Go to the old record bins. Flip through the back issues.
Because you need to get Robert W. Jenson's old work.
Admittedly, you need to read his new work, too. As well as the recent stuff. And the older mid-80s material when he experimented with nu-wave pop.
That actually didn't happen.
There's lots of old gems. Not all of them are available through reprint publishers.
One of the best is The Knowledge of Things Hoped For: The Sense of Theological Discourse. Published by Oxford University Press in 1969, this book is out of print! From my correspondence with Wipf & Stock, Oxford will not permit reprinting so you'll have to find it in libraries or used.
The joy of this book is Jenson's engagement with still-important concerns: semiotics with Origen, analogy with Thomas, ordinary-language issues with the analytical types, and narrative/hermeneutics with the Bultmann folk and history with Pannenberg and Moltmann.
All of this stuff is in the background in the systematic theology. He references it a few times and is really the lengthy discussion of history and hermeneutics that many would have liked to see in the first volume. Not that it would answer all the questions they would lodge against Jenson.

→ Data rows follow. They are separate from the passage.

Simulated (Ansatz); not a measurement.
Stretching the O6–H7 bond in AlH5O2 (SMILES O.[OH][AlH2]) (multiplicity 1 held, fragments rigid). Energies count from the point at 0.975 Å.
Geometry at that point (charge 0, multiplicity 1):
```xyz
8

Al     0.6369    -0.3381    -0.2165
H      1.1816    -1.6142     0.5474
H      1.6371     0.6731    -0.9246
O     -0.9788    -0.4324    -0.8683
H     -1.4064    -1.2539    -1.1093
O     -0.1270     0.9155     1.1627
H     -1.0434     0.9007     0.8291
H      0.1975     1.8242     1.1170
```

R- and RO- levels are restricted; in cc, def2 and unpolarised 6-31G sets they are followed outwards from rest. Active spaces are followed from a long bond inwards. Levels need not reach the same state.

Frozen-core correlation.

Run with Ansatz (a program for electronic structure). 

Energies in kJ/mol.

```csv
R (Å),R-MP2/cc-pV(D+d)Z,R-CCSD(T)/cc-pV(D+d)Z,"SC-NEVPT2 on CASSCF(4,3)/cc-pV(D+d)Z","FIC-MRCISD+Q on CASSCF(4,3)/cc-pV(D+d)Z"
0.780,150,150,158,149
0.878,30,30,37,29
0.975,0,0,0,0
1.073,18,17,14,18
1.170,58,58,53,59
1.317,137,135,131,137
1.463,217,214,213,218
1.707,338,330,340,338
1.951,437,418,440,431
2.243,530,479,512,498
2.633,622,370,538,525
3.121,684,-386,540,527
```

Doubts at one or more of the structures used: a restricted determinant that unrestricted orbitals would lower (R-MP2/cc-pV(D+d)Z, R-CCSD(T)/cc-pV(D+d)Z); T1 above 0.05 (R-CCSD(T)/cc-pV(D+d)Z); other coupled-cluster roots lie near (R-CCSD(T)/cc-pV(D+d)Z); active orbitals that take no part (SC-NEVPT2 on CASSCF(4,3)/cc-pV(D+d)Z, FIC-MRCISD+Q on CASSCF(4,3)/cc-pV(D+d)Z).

Even though the books he wrote before this one on Karl Barth (Alpha & Omega) and after it on Karl Barth (God After God) are obviously Barth-driven, this one is incredibly less so. Rudolf Bultmann is the main instigator here -- and it is mainly about hermeneutics and history.
This is hardly a review or an engagement with his work. There is much I would argue with but since I read it so early in my theological formation I imagine my arguments with it stem from the book itself.